August 28, 2024

Improvement in underlying profit and key indicators for FY24

HIGHLIGHTS

  • Underlying NPAT of $(0.9m) for FY24, an improvement of 40% on FY23
  • Positive underlying NPAT of $0.3m for 2H24, up $1.5m on 1H24
  • Net Interest Income of $19.3m, up 3% on FY23
  • Net Interest Margin for FY24 of 1.06%, down 9bps on FY23
  • Net Interest Margin for 2H24 of 1.20%, up 28bps on 1H24
  • Operating expenses of $21.6m, down $1.5m reflecting continued focus on cost discipline
  • A non-cash impairment charge of $3.6m was taken on the Better Choice Home Loans goodwill
  • Loan book remained steady at $1.37b, reflecting our focus on changing portfolio composition
  • Deposit book remained steady at $1.27b
  • Customer Deposit to Total Loan Ratio of 93%, ensuring stability of funding
  • Higher margin lending portfolio grew to $257m, an increase of 32% on FY23
  • Strong capital adequacy ratio of 23.4%, up from 22.8% in FY23 creating capacity for targeted growth
  • Completed Phase 1 of technology transformation for higher-margin commercial business

Commenting on the results, BNK chief executive Allan Savins, said:

“During FY24, BNK continued its transformation to create solid foundations to achieve sustainable profitability. Given the intense competition in Australia’s residential mortgage industry, we have been focusing on higher margin and capital efficient assets, coupled with disciplined cost control.

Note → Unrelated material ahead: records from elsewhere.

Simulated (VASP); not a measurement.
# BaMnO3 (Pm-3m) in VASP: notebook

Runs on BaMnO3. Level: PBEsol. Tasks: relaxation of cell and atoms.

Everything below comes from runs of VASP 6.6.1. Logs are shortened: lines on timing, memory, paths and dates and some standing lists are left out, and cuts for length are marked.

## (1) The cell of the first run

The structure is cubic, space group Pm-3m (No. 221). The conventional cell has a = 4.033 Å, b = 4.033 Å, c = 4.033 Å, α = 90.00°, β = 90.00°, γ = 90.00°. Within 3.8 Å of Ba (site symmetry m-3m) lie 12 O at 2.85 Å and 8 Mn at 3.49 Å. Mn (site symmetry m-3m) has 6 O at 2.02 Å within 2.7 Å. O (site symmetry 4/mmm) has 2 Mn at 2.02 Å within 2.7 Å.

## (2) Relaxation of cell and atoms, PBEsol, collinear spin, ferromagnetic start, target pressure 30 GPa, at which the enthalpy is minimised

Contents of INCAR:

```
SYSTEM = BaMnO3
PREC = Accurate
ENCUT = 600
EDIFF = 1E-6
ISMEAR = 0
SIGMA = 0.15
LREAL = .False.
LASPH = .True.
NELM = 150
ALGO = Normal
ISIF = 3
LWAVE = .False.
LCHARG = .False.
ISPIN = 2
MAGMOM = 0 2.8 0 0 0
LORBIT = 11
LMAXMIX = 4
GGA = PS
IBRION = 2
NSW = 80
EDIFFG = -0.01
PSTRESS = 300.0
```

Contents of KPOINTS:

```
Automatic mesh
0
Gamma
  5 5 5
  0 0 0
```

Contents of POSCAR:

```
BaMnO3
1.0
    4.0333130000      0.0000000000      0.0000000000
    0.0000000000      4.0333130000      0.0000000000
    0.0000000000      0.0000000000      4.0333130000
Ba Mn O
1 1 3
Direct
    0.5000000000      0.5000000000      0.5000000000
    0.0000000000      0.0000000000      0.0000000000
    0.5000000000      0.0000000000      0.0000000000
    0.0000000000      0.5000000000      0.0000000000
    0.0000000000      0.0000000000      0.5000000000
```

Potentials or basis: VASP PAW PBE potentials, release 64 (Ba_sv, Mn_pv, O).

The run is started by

“In 2H24, we delivered an underlying net profit of $0.3m and significantly improved our underlying performance by 40% for the full year.

“We have again achieved our annual target of $100 million of settlements in higher margin assets, bolstered by the acquisition of $80m in high margin residential loans from Goldman Sachs in March 2024. Higher margin assets now represent close to 19% of our total portfolio.

“Despite an overall steady loan book, we achieved positive underlying NPAT, demonstrating that our emphasis on higher margin assets reduces the need for loan book expansion to attain sustainable profitability. Moving forward, our focus will continue to be on optimising risk-weighted assets and reallocating capital to support future targeted asset growth.

“In addition, we remain committed to disciplined cost management despite inflationary pressures, achieving a $1.5m reduction in operating expenses for FY24 compared to FY23. We will continue to prioritise cost-to-income levels as we move into FY25. “Net interest margin fell 9bps year on year to 1.06% due to the impact of heightened competition but improved during the second half of the year to 1.20%, showing a 28bps increase over the first half of FY24.

“BNK has determined that a non-cash goodwill impairment charge of $3.6m is necessary. This adjustment reflects the Better Choice Home Loans goodwill and a more appropriate valuation due to the change in business model to high margin asset origination. While this write-down impacts our reported earnings, it does not affect our regulatory capital, cash flow or underlying operational performance.

The banking sector continues to experience challenging market conditions, with increased interest rates adding pressure on margins and creating fierce competition across all asset classes.

“Despite these pressures, our customer base remains resilient with approximately forty four percent of our loan customers remaining ahead in their repayments. We had anticipated a rise in arrears during the financial year, however, are pleased to report this remains a very small number in real terms and we are well provisioned in this regard.

“Funding markets also remain competitive with attractive term deposit rates for customers available in market as customers continue to chase yield in the context of the sector repaying its low cost TFF facilities.

“Despite an underlying loss for the full year, BNK has delivered encouraging results, with positive trends continuing to emerge, amidst a challenging economic environment.”

OUTLOOK

“Looking ahead, we remain confident in the long-term potential of our business and continue to focus on driving sustainable profitability, growth and value for our shareholders.

“We remain strongly capitalised, well above APRA’s requirements and our CET1 ratios are above industry averages, which gives us the financial flexibility to reallocate capital to pursue opportunities to continue to grow our high margin business.

“The expansion of the Goldman Sachs off-balance sheet warehouse remains an important strategy for boosting the bank’s income from sources other than interest.

“Technology remains an important enabler and we will continue to invest in technological upgrades to improve our value proposition and efficiencies for both our customers and staff.

“We will also persist in exploring opportunities in new deposit and asset classes, alongside considering inorganic growth and distribution partnerships where appropriate.”